There were some pushes for wafer scale stuff in the 80s , I think we are better suited from an algorithms, EDA and architecture standpoint now to actually make it work. A GPU is actually pretty good test bed and eventually GPU and FPGA functionality will merge into a single programmable compute fabric.
Yield on a wafer scale FPGA could actually be much better than a special purpose chip. The faulty logic elements / LUTs could just be marked as bad and not used.
An ASIC (GPUs are ASICs) running at 300 MHz can do a lot more per cycle than an FPGA at the same technology node running at the same frequency. A lot. Think order-of-magnitude more.
> The faulty logic elements / LUTs could just be marked as bad and not used.
This will screw up your timing, unless you reserve more setup slack (which in turn hurts the achievable performance).
Edit: Or it might have been a PGA, rather than an FPGA.
Fab equipment also has limits in how big a single chip can be due to "reticle limits", i.e., the size of a single mask exposure, and a chip has to be a single exposure (per layer).
The CAD software (place+route) might actually be a limiter here too. Even if, in theory, you had an FPGA with enough logic blocks to match a modern GPU's raw gate count (i.e., circuit size), an FPGA is just a sea of identical configurable blocks and parts of the circuit are assigned to the blocks and connected with wires using something like simulated annealing. This is why FPGA place+route takes so long. In contrast, a custom chip can put exactly the right gates and wires at exactly the right places, and especially for something like a GPU or a large cache where there are lots of repeated elements, this human involvement makes things much more tractable. (It's also why e.g. the caches on a modern CPU die look so pretty, like a big grid of farms or something -- an FPGA-synthesized CPU cache would look nothing like that, and take much more space!)
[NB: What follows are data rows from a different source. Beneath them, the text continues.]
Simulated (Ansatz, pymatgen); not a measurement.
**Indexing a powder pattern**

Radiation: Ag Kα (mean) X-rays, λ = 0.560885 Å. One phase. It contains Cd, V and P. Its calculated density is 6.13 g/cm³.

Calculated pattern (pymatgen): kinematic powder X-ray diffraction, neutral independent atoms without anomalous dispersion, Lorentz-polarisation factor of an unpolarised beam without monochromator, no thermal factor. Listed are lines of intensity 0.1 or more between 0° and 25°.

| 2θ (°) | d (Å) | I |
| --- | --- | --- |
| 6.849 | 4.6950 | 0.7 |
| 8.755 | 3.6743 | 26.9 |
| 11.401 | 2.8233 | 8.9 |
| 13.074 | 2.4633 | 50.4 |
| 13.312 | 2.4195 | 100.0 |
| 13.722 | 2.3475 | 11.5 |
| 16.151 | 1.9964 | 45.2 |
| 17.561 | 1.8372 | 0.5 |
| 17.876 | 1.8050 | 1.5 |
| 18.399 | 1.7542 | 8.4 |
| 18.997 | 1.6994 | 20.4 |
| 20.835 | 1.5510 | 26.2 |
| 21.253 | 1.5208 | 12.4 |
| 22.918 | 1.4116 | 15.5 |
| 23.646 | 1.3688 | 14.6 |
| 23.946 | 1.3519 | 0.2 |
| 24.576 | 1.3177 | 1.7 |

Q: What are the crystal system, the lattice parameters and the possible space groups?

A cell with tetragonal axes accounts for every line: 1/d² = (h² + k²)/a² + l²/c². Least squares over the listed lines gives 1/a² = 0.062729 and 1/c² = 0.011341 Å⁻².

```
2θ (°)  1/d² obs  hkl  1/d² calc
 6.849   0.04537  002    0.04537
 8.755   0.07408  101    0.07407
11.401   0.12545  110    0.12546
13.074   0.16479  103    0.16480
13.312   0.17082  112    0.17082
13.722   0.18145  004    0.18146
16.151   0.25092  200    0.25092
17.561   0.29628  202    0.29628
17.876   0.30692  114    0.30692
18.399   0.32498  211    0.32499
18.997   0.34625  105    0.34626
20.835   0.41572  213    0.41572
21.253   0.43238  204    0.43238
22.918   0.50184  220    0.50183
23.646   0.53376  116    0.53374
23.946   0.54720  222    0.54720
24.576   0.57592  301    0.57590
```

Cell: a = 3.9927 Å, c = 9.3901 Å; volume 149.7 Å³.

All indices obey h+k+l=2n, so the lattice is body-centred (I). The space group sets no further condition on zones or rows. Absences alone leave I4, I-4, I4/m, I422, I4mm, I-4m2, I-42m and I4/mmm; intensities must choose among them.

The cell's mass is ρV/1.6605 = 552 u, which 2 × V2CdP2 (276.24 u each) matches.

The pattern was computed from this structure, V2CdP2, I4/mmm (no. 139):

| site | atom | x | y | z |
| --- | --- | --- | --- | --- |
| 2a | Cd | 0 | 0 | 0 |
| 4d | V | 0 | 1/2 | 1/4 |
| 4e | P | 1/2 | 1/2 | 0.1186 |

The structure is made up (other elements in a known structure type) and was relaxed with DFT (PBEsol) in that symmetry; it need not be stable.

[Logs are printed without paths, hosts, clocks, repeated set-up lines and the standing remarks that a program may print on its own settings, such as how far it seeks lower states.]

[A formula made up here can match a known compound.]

All of that said -- from an academic point of view, this GPGPU core is an impressive piece of work, especially given that it includes an LLVM backend!
FPGA's for ASIC simulation of larger chips are typically arrays of FPGAs rather than single chips.
You get stuff like this:
I'm not aware of anybody shipping a wafer scale FPGA.
Now I get it. Sorry for the misunderstanding, appreciate the expansion.
i wonder if an OpenCL stack can be made..